Media Trump

How the Media Could Get the Last Laugh on Trump

“Behind every image, something has disappeared. And that is the source of its fascination.”

Jean Baudrillard, Why Hasn’t Everything Already Disappeared (p. 32).

According to a New York Times report, “At the midpoint of his term, Mr. Trump has grown more sure of his own judgment and more cut off from anyone else’s than at any point since taking office. He spends ever more time in front of a television…” 

During his 2016 campaign, the Donald confessed to developing positions on national security and foreign policy by watching retired generals on the Sunday shows. These days Trump has access to the FBI, CIA and other intelligence organizations — but has repeatedly conveyed that he does not trust them. Hence, he reportedly continues to rely on the media to understand world events, over and above law enforcement officials and intelligence analysts. He recently berated intelligence officials as “naïve” urging them to “go back to school” for contradicting his assessments on North Korea, Russia, Iran and ISIS.

Yet even as Trump neglects his daily intelligence briefs, he thumbs through the print editions of the New York Times, New York Post, Washington Post and Wall Street Journal every morning – while cable news plays in the background.  Fox, MSNBC and CNN are reportedly “on” constantly, and typically simultaneously, in whatever room Trump finds himself. The president closely monitors how he is depicted in the media, and is known to be especially eager for positive coverage (and sensitive to negative coverage) – even to the point of proposing that the U.S. should launch a new state-run television network to produce positive stories, since the mainstream media isn’t doing it enough. Many of the President’s statements and positions seem to be direct responses to television news coverage on a given day… or occasionally, stories from his Twitter feed.

Of course, one consequence of Trump’s epistemological diet is that if mainstream media are systematically wrong about something, the President’s thinking would likely be distorted in the same direction. We can see this reality at work with regards to Trump’s commitment to “build the wall.”

Trump’s Popularity Rut

In December, Trump declared he’d be “proud” to shut down the government if Congress didn’t provide sufficient funding for his border wall – vowing to keep it shuttered “as long as it takes” to get a deal. We ended up with the longest government shutdown in history. Yet because he ended the standoff empty-handed, the President has vowed to shut down the government again in February if Democrats refused to offer concessions. Unsatisfied with the agreement that ended up on his desk after negotiations, he has now declared a state of emergency  to build a barrier without Congressional approval – and deployed thousands of troops back to the U.S.- Mexico border – to ward off a “virtual invasion” from Mexico.
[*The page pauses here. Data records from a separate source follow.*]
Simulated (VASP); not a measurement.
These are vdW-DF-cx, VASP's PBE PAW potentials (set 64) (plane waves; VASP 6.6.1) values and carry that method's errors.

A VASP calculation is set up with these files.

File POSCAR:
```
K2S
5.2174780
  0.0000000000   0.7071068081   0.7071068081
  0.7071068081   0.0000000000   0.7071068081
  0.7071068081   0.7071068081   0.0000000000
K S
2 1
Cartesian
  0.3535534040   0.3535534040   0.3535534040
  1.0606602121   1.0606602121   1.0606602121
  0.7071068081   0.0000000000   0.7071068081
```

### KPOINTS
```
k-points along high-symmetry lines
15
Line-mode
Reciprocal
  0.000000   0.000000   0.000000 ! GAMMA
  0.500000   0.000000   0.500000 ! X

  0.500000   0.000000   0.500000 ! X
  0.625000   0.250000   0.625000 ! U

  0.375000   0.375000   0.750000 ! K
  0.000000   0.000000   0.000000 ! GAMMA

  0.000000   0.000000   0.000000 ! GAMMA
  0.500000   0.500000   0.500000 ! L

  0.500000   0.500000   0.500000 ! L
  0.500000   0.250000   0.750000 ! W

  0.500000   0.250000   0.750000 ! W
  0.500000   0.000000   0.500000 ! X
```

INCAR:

In the leadup to the 2018 midterm elections Trump also deployed troops to the border after warning of an “invasion” by Central American refugees. His political team ran a campaign ad on the dangers of immigrants that even Fox News viewed as too extreme.  Shortly after the midterms, as his administration came under fire for deploying tear gas and pepper spray against asylum seeking migrants, Trump doubled down on his xenophobic talking points to the point where even Ammon Bundy — a noted Trump supporter who led the 2016 armed occupation of the Malheur National Wildlife Refuge — declared, “He’s basically called them all criminals… it’s all fear-based, and it’s frankly based upon selfishness.”

When one’s rhetoric on immigration is so extreme it alienates Fox News and right-wing militiamen, one has truly lost the plot. Indeed, according to a recent report by a Republican polling company, this approach may have cost Republicans the House.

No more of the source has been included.